D: Why not just show it to you? D: So we asked a couple of our funniest friends, that aren’t easily offended, to come join us. P: Let’s go get em’! P: Are you okay. D: This is me just sliding out to go get them. P: I’ve eaten a lot of Haribo, Hazel: Yes. P: So this could be a mess. D: *singing* he’s frickin’ zazzed. P: I’m zazzed on the sugar! D: *singing* sliiide to left H: Zazzed AF. P: This table was not made for four people. P: I’m gonna say that now.
D: Well it’s not meant for four in a row. T: Yeah, no. P: Very touchy, aren’t we, look at this. P: Mm. T: This is nice. P: We could give each other mutual massages. D: This is gonna get flagged now. T: If you’ve never been to London – T: If you’ve never ridden the tube in London… P: This is what it’s like! T: This is it, yeah. HI P: We’re here with Hazel and Tom!
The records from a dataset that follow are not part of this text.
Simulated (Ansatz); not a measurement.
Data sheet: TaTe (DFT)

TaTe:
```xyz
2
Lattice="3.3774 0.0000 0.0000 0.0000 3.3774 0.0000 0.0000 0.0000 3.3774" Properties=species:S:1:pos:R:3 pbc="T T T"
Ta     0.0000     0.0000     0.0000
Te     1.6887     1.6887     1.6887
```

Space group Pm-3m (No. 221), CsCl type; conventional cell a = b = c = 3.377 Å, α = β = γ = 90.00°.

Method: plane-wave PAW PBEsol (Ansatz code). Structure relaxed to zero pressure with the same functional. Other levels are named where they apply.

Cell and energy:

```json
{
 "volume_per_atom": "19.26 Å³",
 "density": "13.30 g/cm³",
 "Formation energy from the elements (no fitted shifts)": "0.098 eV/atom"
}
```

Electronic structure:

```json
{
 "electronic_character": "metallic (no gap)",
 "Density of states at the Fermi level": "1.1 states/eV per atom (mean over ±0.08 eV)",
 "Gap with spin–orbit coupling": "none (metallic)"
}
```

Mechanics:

T: Nailed it. T: That’s the – that’s the way it is. Plotwizzle. D: It’s got a matte finish, what d’you think about that? T: oOH yeah, it’s quite nice! H: It’s very high quality. D: No, no, Tom, really – T: Really get into it. P: Massage it. P: With your fingers. D: Right? D: Isn’t it good? T: Can we get the music? *sensual music* P: YEAH *Dan singing Careless Whisper sax solo* D: So, er, as you can see, it’s, er. *all laughing* D: Four to eight players, 20 minutes to play. D: So this video can have more ads on it. P: It can. D: Just kidding. T: I’m actually quite nervous. D: They’re frickin’ zazzed. H: I thought I was here to play g a m e s P: Yeah, Hazel was like ‘Where’s the computer?’ D: Where’s the computer? Oh no, we’re gettin’ table…d. P: Tabled. D: That means drunk, we’re not getting drunk yet. D: That’s a different video. P: Not yet. P: I can’t believe it’s actually here. D: It’s weird. P: Yeah. D: It’s been in Phil’s brain for ages. P: And now it’s gonna get released all over the table! T: That sounds… D: That’s a weird sentence. T: Yeah, that’s not… D: Don’t say that Phil D: Oh, God. D: Boom. P: OHHHH D: Erm, so. T: What’s this? D: Every one comes with a little Polaroid. D: We’ll put that on the screen for you now. H: Why??? D: Because we made the game. P: We birthed the game. H: But why this? T: May I? P: That’s what happens when you create something. T: O H T: GOD D: It’s got a wholesome message – look… P: We tried to make something as scary as possible. D: Look, if someone… T: Why’re you so pink in this? D: … in Target just stumbles upon this and buys it, D: we feel like they should know who Dan and Phil are, and how they made the game and stuff. T: And you hand draw all of these right? Every single one? P: Yeah, every one. D: Every single one.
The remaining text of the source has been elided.